Nick Sologoub Nick Sologoub - 1 month ago 12
C# Question

XmlTextReader ignores CheckCharacters=false when Normalisation is on

I have implemented my XmlTextReader with overridden setting for CheckCharacters. Something like this:

class MyXmlTextReader : XmlTextReader
{
public MyXmlTextReader(TextReader input) : base(input)
{
}

/// <summary>
/// Settings
/// </summary>
public override XmlReaderSettings Settings
{
get { return new XmlReaderSettings { CheckCharacters = false }; }
}
}


When I use it in normal scenario with invalid xml data everything works fine:

var sr3 = new StringReader(xml);
var xr3 = new MyXmlTextReader(sr3);
var obj3 = (MyObject)ser.Deserialize(xr3);


But as soon as I turn on normalisation, I start getting InvalidCharacter exceptions:

var sr3 = new StringReader(xml);
var xr3 = new MyXmlTextReader(sr3);
xr3.Normalization = true;
var obj3 = (MyObject)ser.Deserialize(xr3);


Is there a way to have normalisation, but at the same time ignore invalid xml characters?

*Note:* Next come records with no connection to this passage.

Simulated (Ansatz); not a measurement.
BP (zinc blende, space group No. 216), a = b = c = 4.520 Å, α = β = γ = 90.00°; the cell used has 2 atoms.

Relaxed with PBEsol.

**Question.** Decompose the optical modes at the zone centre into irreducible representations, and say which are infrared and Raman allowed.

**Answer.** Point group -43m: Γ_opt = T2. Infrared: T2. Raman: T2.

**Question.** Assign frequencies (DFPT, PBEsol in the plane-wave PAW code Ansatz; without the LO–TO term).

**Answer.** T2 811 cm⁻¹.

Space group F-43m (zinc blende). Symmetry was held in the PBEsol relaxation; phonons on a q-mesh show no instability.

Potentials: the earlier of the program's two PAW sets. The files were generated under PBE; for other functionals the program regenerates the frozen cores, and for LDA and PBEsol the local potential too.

Here is a sample application to reproduce the problem:
https://gist.github.com/ncksol/29bd6490edd0580c25f7338b417b37d3

Answer

This appears to be a shortcoming in the implementation:

  • XmlReader has no Normalization property.
  • XmlReader.Create allows you to pass CheckCharacters as a setting, but since it returns XmlReader, you can't control the normalization through it.
  • XmlTextReader (actually wrapping XmlTextReaderImpl) has Normalization, but no public CheckCharacters property, and no way of accepting XmlReaderSettings.
  • Finally, XmlTextReaderImpl, which does all the real work, can do both normalization and omitted character checking, but due to all of the above, there is no public path to configuring it that way.

If you don't mind relying on the implementation in this case, it can be done through reflection:

var sr3 = new StringReader(xml);
var xr3 = XmlReader.Create(sr3, new XmlReaderSettings { CheckCharacters = false });
// xr3.Normalization is not accessible
xr3.GetType()
    .GetProperty("Normalization", BindingFlags.Instance | BindingFlags.NonPublic)
    .SetValue(xr3, true);

var obj3 = (MyObject)ser.Deserialize(xr3);

Hacky, but still far preferable over implementing XmlTextReader from scratch which, given all the cleverness in the implementation, is not something to undertake lightly.

Note that XmlReader.Create is not contractually obligated to return an instance of a type that has a Normalization property, it just happens to do so in the current implementation.